What is idea behind that? Simply - instead of doing calculations we treat each set of numbers as polynomial: $$ p(t) = at^2 + bt + c $$ $$ q(t) = xt^2 + yt + z $$

And we are looking for polynomial:

$$ w(t) = p(q) \cdot q(t) = w_4 t^4 + w_3 t^3 + w_2 t^2 + w_1 t + w_0 $$

As it can be easily seen each coefficient $w_i$ of our $w(t)$ polynomial is one of products from multiplication. To avoid multiplication of polynomials (which would kill the case) we will try to approximate (calculate) coefficients of $w(t)$ using our $p(t)$ and $q(t)$ polynomials. To do so we need some approximation points. For 5 variables ($w_0,w_1,w_2,w_3,w_4$) we need 5 points. Let those be (as in wikipedia article) $t \in \{-2,-1,0,1,\infty\} $.

Points of polynomial evaluation may be whatever you wish. But it is common to chose $0$ and $\infty$ among them. In case of polynomials value at $\infty$ doesn't really make sense so instead of this we are using $$ p(\infty) = \lim_{t \to \infty} {{p(t)} \over {t^{deg(p)}}} $$

And thus it is always coefficient of highest power (like $w_4$ in case of $w(t)$)

Having this explained let's try it:

$$ \begin{array}[b]{l} t=0 &&p(0) = c \\ &&q(0) = z \\ t=1 &&p(1) = a +b +c \\ &&q(1) = x +y +z \\ t=-1 &&p(-1) = a -b +c \\ &&q(-1) = x -y +z \\ t=-2 &&p(-2) = 4a-2b +c \\ &&q(-2) = 4x-2y +z \\ t=\infty &&p(\infty) = a \\ &&q(\infty) = x \end{array} $$ Which leads us to: $$ \begin{array}[b]{l} w(0) &&= w_0 &&= cz \\ w(1) &&= w_4 +w_3+w_2+w_1+w_0 &&= (a+b+c)(x+y+z) \\ w(-1) &&= w_4 -w_3+w_2-w_1+w_0 &&= (a-b+c)(x-y+z) \\ w(-2) &&= 16w_4-8w_3+4w_2-2w_1+w_0 &&= (4a-2b+c)(4x-2y+z)\\ w(\infty) &&= w_4 &&= ax \end{array} $$ So we see that there is only needed 5 multiplications of those specific sums and we're almost there.

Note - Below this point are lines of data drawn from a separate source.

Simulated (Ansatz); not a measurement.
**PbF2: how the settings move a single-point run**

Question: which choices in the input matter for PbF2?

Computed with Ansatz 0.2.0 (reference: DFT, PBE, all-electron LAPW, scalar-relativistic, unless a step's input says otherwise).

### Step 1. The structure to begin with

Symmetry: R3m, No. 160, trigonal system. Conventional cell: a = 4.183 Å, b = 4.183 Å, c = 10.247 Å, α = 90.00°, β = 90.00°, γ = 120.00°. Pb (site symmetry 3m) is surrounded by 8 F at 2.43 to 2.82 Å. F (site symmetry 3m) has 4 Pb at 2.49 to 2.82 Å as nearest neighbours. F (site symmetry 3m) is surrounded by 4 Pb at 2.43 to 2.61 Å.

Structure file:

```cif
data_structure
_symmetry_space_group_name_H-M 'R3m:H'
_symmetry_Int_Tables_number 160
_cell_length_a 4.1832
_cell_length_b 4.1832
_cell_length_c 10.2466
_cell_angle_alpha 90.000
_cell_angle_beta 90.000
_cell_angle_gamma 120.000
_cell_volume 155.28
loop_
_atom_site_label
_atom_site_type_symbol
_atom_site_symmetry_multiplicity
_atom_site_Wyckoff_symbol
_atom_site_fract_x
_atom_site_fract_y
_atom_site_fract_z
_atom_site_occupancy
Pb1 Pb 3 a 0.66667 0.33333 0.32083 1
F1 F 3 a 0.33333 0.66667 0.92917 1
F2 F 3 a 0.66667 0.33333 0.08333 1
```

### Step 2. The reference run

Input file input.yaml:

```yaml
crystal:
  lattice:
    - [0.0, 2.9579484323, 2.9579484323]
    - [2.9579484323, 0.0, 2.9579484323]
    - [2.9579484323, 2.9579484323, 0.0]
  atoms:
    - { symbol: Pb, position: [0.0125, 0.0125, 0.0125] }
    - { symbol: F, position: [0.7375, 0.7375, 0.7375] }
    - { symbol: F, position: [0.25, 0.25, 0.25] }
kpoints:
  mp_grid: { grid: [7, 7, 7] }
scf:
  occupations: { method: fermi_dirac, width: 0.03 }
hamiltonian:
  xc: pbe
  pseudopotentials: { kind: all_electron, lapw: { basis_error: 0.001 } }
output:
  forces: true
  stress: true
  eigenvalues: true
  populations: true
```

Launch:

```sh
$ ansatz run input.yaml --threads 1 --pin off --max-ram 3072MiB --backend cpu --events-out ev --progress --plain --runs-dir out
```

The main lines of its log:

To speed things up let's use matrix representation of equations above:

$$ \begin{pmatrix} w(0) \\ w(1) \\ w(-1)\\ w(-2)\\ w(\infty) \end{pmatrix} = \begin{pmatrix} 1 && 0 && 0 && 0 && 0 \\ 1 && 1 && 1 && 1 && 1 \\ 1 && -1 && 1 && -1 && 1 \\ 16 && -8 && 4 && -2 && 1 \\ 0 && 0 && 0 && 0 && 1 \end{pmatrix} \cdot \begin{pmatrix} w_0 \\ w_1 \\ w_2 \\ w_3 \\ w_4 \end{pmatrix} $$

Using inverse of this matrix (taken directly from Wikipedia):

$$ \begin{pmatrix} w_0 \\ w_1 \\ w_2 \\ w_3 \\ w_4 \end{pmatrix} = \begin{pmatrix} 1 & 0 & 0 & 0 & 0 \\ 1/2 & 1/3 & -1 & 1/6 & -2 \\ -1 & 1/2 & 1/2 & 0 & -1 \\ -1/2 & 1/6 & 1/2 & -1/6 & 2 \\ 0 & 0 & 0 & 0 & 1 \end{pmatrix} \cdot \begin{pmatrix} w(0) \\ w(1) \\ w(-1) \\ w(-2) \\ w(\infty) \end{pmatrix} $$ Which leads to: $$ \begin{array}[b]{l} w_0 = cz \\ w_1 = \frac {w(0)} 2 + \frac {w(1)} 3 - w(-1) + \frac {w(-2)} 6 -2 w(\infty) \\ w_2 = -w(0) + \frac {w(1)} 2 + \frac {w(-1)} 2 - w(\infty) \\ w_3 = -\frac{w(0)} 2 + \frac{w(1)} 6 + \frac{w(-1)} 2 - \frac{w(-2)} 6 + 2 w(\infty) \\ w_4 = ax \end{array} $$ And finally: $$ \begin{array}[b]{l} w_0 = cz \\ w_1 = \frac {cz} 2 + \frac {(a+b+c)(x+y+z)} 3 - (a-b+c)(x-y+z) + \frac {(4a-2b+c)(4x-2y+z)} 6 -2 ax \\ w_2 = -cz + \frac {(a+b+c)(x+y+z)} 2 + \frac {(a-b+c)(x-y+z)} 2 - ax \\ w_3 = -\frac{cz} 2 + \frac{(a+b+c)(x+y+z)} 6 + \frac{(a-b+c)(x-y+z)} 2 - \frac{(4a-2b+c)(4x-2y+z)} 6 + 2 ax \\ w_4 = ax \end{array} $$

Edit:

For those looking to use those equations as support for some programming (as myself - I needed this for my own 96bit integer class):

  1. Take overflow into account - especially with addition as it may be easily overlooked but will happen - especially when adding 3 segments with multipliers like 16 etc.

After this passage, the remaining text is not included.